High resolution modelling of the North Icelandic Irminger Current (NIIC)
Abstract. The northward inflow of Atlantic Water through Denmark Strait – the North Icelandic Irminger Current (NIIC) – is simulated with a numerical model of the North Atlantic and Arctic Ocean. The model uses the technique of adaptive grid refinement which allows a high spatial resolution (1 km horizontal, 10 m vertical) around Iceland. The model is used to assess time and space variability of volume and heat fluxes for the years 1997–2003. Passive tracers are applied to study origin and composition of NIIC water masses.
The NIIC originates from two sources: the Irminger Current, flowing as part of the sub-polar gyre in 100–500 m depth along the Reykjanes Ridge and the shallow Icelandic coastal current, flowing north-westward on the south-west Icelandic shelf. The ratio of volume flux between the deep and shallow branch is around 2:1. The NIIC continues as a warm and saline branch northward through Denmark Strait where it entrains large amounts of polar water due to the collision with the southward flowing East Greenland Current. After passing Denmark Strait, the NIIC follows the coast line eastward being an important heat source for north Icelandic waters.

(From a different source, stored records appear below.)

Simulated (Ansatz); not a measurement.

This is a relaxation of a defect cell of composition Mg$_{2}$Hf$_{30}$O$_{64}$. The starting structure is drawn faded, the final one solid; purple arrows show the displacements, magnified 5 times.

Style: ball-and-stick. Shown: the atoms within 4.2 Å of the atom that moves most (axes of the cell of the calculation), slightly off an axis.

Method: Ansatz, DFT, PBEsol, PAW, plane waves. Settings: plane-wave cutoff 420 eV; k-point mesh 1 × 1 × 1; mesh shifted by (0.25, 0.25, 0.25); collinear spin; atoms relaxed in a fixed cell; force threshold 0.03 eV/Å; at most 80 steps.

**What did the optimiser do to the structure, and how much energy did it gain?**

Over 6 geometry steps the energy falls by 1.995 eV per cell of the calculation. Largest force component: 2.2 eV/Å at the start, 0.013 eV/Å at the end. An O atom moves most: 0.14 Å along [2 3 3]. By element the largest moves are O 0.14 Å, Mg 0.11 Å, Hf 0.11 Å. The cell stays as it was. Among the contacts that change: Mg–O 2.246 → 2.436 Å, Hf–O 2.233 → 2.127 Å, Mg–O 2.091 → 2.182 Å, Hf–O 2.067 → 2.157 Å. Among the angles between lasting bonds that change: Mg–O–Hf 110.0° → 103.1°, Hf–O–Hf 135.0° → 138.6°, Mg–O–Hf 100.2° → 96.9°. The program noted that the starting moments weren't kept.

At least 60% of the temporal temperature variability of north Icelandic waters is caused by the NIIC. The NIIC volume and heat transport is highly variable and depends strongly on the wind field north-east of Denmark Strait. Daily means can change from 1 Sv eastward to 2 Sv westward within a few days. Highest monthly mean transport rates occur in summer when winds from north are weak, whereas the volume flux is reduced by around 50% in winter. Summer heat flux rates can be even three times higher than in winter. The simulation also shows variability on the interannual scale. In particular weak winds from north during winter 2002/2003 combined with mild weather conditions south of Iceland led to anomalous high NIIC volume (+40%) and heat flux (+60%) rates. In this period, simulated north Icelandic water temperatures are at least 0.5 K warmer than average.